When I first saw Matt Arbuckle's new paintings, I was instantly reminded of sun faded curtains, well-worn clothing, aged newspapers, watermarked photographs, rusted cars and corroded tin roofs - remnants of life marked by the elements. These impressions of 'life' get to the crux of Arbuckle's motivations in creating these works. When speaking with the artist in his studio he revealed a desire to achieve a sense of real movement and depth in his paintings, concerns which have origins in twentieth-century modernist art movements.
Arbuckle pointed me towards the Supports/Surfaces artists, a group working in France from the mid-1960s to mid-70s. These artists were interested in deconstructing the essential elements of a painting - the support (stretcher) and surface (canvas) - and experimenting with pushing the limits of the painting medium. Supports/Surfaces artists rejected the paintbrush, and instead applied colour to their fabric through staining, bleaching, imprinting, dying and burning. Interested in traditionally domestic or industrial techniques, they were motivated primarily by process over outcome.1
Across the Atlantic, artists in America had also been experimenting with similar processes. Helen Frankenthaler is considered a pioneer of the soak-stain technique, which she developed in the early 1950s, involving laying raw unprimed canvas on the studio floor and pouring thinned paint onto the canvas from all sides.2 Morris Louis is known for his 'veil paintings' (1953-60), in which he poured diluted pigment onto the canvas, with multiple washes of paint intermingling the colours in vertical lines, creating the effect of moving curtains, or veils.3
In the late 1960s, Sam Gilliam started creating 'drape paintings', which consisted of stained fabric or paper that were displayed unstretched, and hung or suspended in draped formations, supposedly inspired by laundry hanging on clotheslines.4
Pursuing his own fascination with drapery, in recent years Arbuckle has transitioned from the more traditional painting process of oil on linen to painting on voile (the French word for 'veil'), a semi-sheer lightweight polyester fabric. The nature of the material is such that pigment easily permeates the weave and gives a translucent impression. To create these new works, Arbuckle took the painting off the wall and placed it on the studio floor. Sheets of voile were placed down atop sheets of cardboard and the fabric wetted. Working from above, the colour - a mixture of acrylic paint thinned to the consistency of a dye - was applied using squirty bottles and pushed through the fabric using the artist's hands. This new process stemmed from Arbuckle's desire for the paint to penetrate the weave, to be integrated into the surface of the painting, rather than sitting atop it.Unknowingly, and quite organically, Arbuckle began exploring processes of pleating, folding and binding that are akin to shibori, a technique of 'resist dying', popularised in Japan. Instead of treating fabric as a purely two-dimensional surface to be decorated onto, shibori utilises and accentuates the potential for a piece of fabric to have three-dimensional form by folding, crumpling, stitching, plaiting, or plucking and twisting. This understanding is key to Arbuckle's recent paintings.

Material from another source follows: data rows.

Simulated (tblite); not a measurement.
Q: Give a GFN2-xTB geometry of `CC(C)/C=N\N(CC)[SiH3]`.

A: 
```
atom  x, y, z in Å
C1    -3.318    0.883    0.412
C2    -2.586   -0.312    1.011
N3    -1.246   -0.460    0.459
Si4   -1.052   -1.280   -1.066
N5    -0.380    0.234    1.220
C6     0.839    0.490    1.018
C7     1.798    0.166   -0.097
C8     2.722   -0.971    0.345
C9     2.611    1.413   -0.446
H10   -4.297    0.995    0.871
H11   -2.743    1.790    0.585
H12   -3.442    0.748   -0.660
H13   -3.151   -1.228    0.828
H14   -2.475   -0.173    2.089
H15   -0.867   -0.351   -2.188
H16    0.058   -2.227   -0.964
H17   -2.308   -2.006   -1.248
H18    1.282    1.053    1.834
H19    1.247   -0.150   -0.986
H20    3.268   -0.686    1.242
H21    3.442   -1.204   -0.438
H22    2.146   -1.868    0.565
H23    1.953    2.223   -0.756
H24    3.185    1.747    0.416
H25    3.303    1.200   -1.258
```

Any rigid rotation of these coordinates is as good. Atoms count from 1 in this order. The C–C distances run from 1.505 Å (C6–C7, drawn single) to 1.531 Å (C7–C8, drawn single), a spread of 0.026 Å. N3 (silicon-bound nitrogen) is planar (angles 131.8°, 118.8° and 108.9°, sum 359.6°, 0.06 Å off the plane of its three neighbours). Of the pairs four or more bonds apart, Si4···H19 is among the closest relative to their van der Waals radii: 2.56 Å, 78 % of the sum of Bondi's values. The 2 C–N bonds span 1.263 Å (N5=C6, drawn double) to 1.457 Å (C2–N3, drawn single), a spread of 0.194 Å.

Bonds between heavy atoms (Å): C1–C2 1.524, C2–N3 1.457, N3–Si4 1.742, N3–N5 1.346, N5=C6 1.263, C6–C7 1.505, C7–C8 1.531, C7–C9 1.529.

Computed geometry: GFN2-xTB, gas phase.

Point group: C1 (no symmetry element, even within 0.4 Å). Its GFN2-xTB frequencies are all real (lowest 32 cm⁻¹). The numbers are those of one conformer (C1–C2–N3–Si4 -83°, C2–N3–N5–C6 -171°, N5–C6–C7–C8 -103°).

The fabric, manipulated in various configurations between layers of applying pigment, has absorbed markings from the process and revealed a topographical landscape: crevices and valleys where the colour ran, pooled and bled; channels and roads from the folds, creases and pleats; and the rough texture of corrugated cardboard imprinted onto the surface. Over a series of painting sessions (usually between one and six), the paint was allowed to dry and the voile unfolded and refolded to create new patterning. In some experiments the voile was drapedover structures, constructed using found materials, to create different types of marks on the surface. The result is an incredible impression of visual depth and movement, despite the physical flatness of the painting's surface.
Norwegian painter Edvard Munch coined the term 'hestekur' (roughly translated to 'horse cure') to describe his habit of deliberately manhandling his paintings and leaving them outside in the elements to see how they would fare. This practice aimed to challenge the notion of an artwork's preciousness. In a similar way, Arbuckle has tested the robustness of the paintings. There is a grimy quality to the surface of the paintings, with sediment and matter congealed on the surface. Like skin, the paintings absorb their environment and journey, from first to last marking, creating a complete narrative. Only in some of these works has Arbuckle applied, as a final gesture, an oil stick crayon to the surface of the paintings: a hint of the artist's hand at play in its composition.
It is not surprising to me that Arbuckle cites an underlying interest in the formal elements of the landscape - its horizons and intersections - as a consideration in his painting. Recurring in these paintings is a tartan-like gridded structure. Horizontal and vertical lines run though the works, intersecting to divide the composition into sections. The grid is an important feature of painting: it comes from the structure of the painting, its stretcher bar frame and supports.
In his new body of works, Arbuckle has deconstructed painting, roughed it up then put it back together again, stretched over supports, framed in aluminium and hung it on the wall. These are indeed process-driven paintings. The artist has expressed his renewed enjoyment in the painting process itself, and it shows in the loose, playful markings. A focus on process does not, in this case, detract from a successful outcome. In making these works, the artist asked himself, what makes an abstract painting pleasing? Is it an attraction to the colour? A sense of movement? Evidence of the artist's hand? In these paintings, I propose that he has succeeded in all accounts.
1 Bernard Ceysson, Supports/Surfaces: A Moment/A Movement, Ceysson Éditions d'Art, 2014.
2 Helen Frankenthaler Foundation, 2020, accessed 6 April 2020, http://www.frankenthalerfoundation.org/
3 Diane Upright, Morris Louis: The Complete Paintings, New York: Harry N. Abrams, Inc., 1985, pp. 49-58, accessed 6 April 2020,http://morrislouis.org/morrislouis/page/technique_of_morris_louis
4 Jonathan P. Binstock, Sam Gilliam: a retrospective, Berkeley and Los Angeles, California: University of California Press; Washington, DC: Corcoran Gallery of Art, 2005.